Temporal Backtracking Search for Test-time Generative Video Reasoning

用于测试时生成式视频推理的时间回溯搜索

Abstract: While test-time scaling has revolutionized reasoning in large language models, generative video reasoning remains bottlenecked by a single-shot paradigm. We demonstrate that searching over denoising steps cannot rescue logically flawed rollouts because spatial trajectories commit early in the diffusion process.

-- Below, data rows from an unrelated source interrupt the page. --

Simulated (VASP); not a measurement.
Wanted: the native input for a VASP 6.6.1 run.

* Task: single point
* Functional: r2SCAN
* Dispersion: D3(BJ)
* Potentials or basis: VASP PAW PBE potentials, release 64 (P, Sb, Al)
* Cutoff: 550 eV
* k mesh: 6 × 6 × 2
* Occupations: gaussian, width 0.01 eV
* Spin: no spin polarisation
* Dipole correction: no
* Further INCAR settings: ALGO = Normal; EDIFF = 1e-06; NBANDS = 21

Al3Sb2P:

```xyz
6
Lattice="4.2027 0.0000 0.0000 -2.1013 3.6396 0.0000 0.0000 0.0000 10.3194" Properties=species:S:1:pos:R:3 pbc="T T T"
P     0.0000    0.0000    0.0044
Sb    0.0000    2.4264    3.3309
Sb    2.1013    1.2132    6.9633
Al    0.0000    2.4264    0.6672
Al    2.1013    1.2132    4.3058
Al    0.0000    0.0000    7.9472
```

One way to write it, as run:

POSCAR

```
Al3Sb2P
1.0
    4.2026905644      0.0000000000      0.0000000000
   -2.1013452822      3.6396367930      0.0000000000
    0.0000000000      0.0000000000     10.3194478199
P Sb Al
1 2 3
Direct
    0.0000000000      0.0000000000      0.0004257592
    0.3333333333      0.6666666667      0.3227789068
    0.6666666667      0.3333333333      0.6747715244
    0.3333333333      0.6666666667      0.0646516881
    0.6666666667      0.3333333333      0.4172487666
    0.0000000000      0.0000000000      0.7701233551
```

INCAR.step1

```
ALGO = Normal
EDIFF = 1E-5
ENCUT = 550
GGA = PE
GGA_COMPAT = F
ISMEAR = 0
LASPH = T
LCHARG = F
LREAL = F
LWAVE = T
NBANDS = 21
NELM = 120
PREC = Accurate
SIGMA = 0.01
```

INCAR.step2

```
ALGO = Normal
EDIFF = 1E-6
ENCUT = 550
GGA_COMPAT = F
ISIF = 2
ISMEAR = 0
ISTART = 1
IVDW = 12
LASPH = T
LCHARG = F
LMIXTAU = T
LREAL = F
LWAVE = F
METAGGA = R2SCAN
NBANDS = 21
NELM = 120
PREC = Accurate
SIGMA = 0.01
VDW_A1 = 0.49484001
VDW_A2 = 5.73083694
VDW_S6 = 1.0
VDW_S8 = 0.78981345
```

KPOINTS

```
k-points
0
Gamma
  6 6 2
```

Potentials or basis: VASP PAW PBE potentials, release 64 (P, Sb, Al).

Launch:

摘要： 尽管测试时扩展（test-time scaling）彻底改变了大语言模型的推理能力，但生成式视频推理仍受限于“单次生成”（single-shot）范式。我们证明，在去噪步骤中进行搜索无法挽救逻辑错误的生成结果，因为空间轨迹在扩散过程的早期阶段就已经确定了。

Root-level Best-of-N (BoN) sampling is similarly inefficient: reasoning errors cluster early in the temporal axis, and resampling blindly discards verified upstream progress. To unlock effective test-time scaling for video models, we introduce Temporal Backtracking Search (TBS), which shifts the search space to the temporal axis.

根级“最佳 N 采样”（Best-of-N, BoN）同样效率低下：推理错误往往集中在时间轴的早期，而重采样则盲目地丢弃了已验证的上游进度。为了释放视频模型有效的测试时扩展能力，我们引入了时间回溯搜索（Temporal Backtracking Search, TBS），将搜索空间转移到了时间轴上。

TBS transforms video generation into an iterative generate-verify-restart loop via three core mechanisms: (1) variable-K conditioning to resume generation from arbitrary clean prefixes; (2) temporal process verification to localize failures and extract valid restart anchors; and (3) prefix-based search to reallocate compute toward extending correct trajectories rather than root resampling.

TBS 通过三个核心机制将视频生成转化为一个“生成-验证-重启”的迭代循环：(1) 可变 K 条件化（variable-K conditioning），用于从任意干净的前缀恢复生成；(2) 时间过程验证，用于定位故障并提取有效的重启锚点；以及 (3) 基于前缀的搜索，将计算资源重新分配给扩展正确的轨迹，而非进行根级重采样。

Across algorithmic, navigation, and robotics domains, TBS Pareto-dominates matched-budget BoN. In a strict out-of-distribution setting where one-shot generation collapses (0.7% for BoN), TBS achieves 22.7%, with every solved episode stemming from a restarted branch. Ultimately, TBS reveals that the local reasoning competence of video models far exceeds what single-shot rollouts indicate, providing a scalable test-time framework to unlock it.

在算法、导航和机器人领域，TBS 在帕累托最优性上超越了同等预算下的 BoN。在单次生成几乎失效（BoN 成功率仅为 0.7%）的严格分布外（OOD）设置中，TBS 达到了 22.7% 的成功率，且每个成功解决的片段均源自重启的分支。最终，TBS 表明视频模型的局部推理能力远超单次生成所展现的水平，并提供了一个可扩展的测试时框架来释放这一潜力。